UAW President Says Things Won’t Change With Chrysler Ownership

Second marriages are often described as the triumph of hope over experience. It’s already beginning to look as if the pundits optimism regarding the UAW’s majority ownership is likewise mostly hope.

Here from Clusterstock is Joe Weisenthall’s take:

“But a car company with significant UAW ownership is bound to be run much better than car companies under the previous scenario because the Union, finally, will have a stake in the companies success. They’ve never had that before. Previously, their relationship was, frankly, parasitical. The union had no real reason to see the car companies succeed. They just wanted their wages maintained, their pension fully funded and their healthcare.”

But you can’t be a parasitical on yourself. That’s impossible. The only way the union’s equity stakes in the car companies will be worth something is if the car companies make it. And if the car companies flail, they won’t really have anyone else to blame.

I don’t mean to pick on Joe. There were plenty of other sentiments along this line. Here and here are links to a couple of other opinions.

It seems as if Ron Gettelfinger, the head of the UAW, views things a bit differently. According to the WSJ he told Fox News that things aren’t really going to change all that much.

“The United Auto Workers president is seeking to distance his union from direct responsibility for the future of Chrysler LLC, noting 55% of the auto maker will be owned by a retiree health care trust fund and not the union itself. 

“It’s this independent trust that will own these shares,” UAW President Ron Gettelfinger said on the Fox Business Network Friday morning. Mr. Gettelfinger’s office did not immediately respond to interview requests.

The trust–known as a Voluntary Employee Beneficiary Association, or VEBA–is supposed to take ownership of 55% of Chrysler as part of a government-brokered cost-cutting plan that union workers ratified earlier this week. Chrysler filed for federal bankruptcy protection Thursday.

Mr. Gettelfinger also implied in the Fox interview that the UAW would be able to act independently, even strike if necessary, despite the fact that the union would own a critical piece of the company through the VEBA trust.

“The VEBA is controlled by the outside independent directors who have been appointed by a judge to serve on that,” he said. “We have less UAW representation on the VEBA. And as far as the board seat that the VEBA is going to get [on the Chrysler board] with the approval of the UAW, the voting will be done by independent directors….So, I don’t see that conflict of interest issue.”

Mr. Gettelfinger added that “we have issues and occasionally we’ll have a strike but we settle 98% of our agreements without any kind of an altercation with the employer. It’s in our best interests. It’s in their best interests.” 
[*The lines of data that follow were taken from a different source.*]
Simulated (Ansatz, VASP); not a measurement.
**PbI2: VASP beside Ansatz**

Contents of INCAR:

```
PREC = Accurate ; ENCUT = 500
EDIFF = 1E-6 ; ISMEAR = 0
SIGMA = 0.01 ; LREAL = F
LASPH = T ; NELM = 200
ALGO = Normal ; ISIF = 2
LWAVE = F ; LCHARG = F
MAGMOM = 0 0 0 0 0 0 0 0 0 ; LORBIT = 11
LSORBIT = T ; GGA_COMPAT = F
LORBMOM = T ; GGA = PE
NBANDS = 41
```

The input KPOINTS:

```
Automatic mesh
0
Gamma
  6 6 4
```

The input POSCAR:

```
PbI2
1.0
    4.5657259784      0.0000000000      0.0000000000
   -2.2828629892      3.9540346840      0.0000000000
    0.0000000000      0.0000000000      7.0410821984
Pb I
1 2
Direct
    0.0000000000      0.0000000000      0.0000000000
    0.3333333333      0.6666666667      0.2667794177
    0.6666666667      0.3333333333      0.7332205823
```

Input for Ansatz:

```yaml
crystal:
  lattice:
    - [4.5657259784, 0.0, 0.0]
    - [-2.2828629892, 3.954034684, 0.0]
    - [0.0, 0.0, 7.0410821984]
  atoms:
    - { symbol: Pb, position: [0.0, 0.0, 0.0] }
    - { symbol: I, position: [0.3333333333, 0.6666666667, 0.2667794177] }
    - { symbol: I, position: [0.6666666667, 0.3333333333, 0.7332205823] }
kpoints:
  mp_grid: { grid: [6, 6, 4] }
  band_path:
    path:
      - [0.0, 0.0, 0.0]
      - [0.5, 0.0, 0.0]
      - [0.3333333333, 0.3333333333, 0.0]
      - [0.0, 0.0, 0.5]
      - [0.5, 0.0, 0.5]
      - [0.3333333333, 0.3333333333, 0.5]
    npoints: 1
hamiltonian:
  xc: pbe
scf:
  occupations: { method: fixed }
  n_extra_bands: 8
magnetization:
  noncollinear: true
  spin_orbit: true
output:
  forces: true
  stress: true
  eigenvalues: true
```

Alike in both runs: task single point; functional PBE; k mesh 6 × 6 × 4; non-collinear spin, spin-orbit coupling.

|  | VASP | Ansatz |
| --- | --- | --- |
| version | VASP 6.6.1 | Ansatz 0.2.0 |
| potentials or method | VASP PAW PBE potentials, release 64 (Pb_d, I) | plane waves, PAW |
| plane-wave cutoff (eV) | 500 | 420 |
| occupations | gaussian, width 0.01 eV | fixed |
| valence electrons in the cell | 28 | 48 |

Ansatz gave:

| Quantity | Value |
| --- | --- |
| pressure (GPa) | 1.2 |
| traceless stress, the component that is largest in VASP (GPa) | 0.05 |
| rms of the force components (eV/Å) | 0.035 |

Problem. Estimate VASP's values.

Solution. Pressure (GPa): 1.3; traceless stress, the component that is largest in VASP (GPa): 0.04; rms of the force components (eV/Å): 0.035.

That doesn’t sound to me like a guy who believes that somehow a magical alignment of worker, management and owner interests has occurred. It’s worth noting that around 30% of Chrysler UAW members voted against the plan. I’m sure that wasn’t lost on Mr. Gettelfinger. He knows well that minority can turn into a majority in the blink of an eye, particularly so if Chrysler doesn’t prosper and all that stock turns into just so much paper.

The average worker is justifiably concerned with how much money is going into his pocket and what kind of benefits he can wring out of his employer. The prospect that sometime down the road a slug of stock might materially benefit him is a view that is treated with a high degree of skepticism.

Don’t expect union-management relationships to change all that much in Detroit.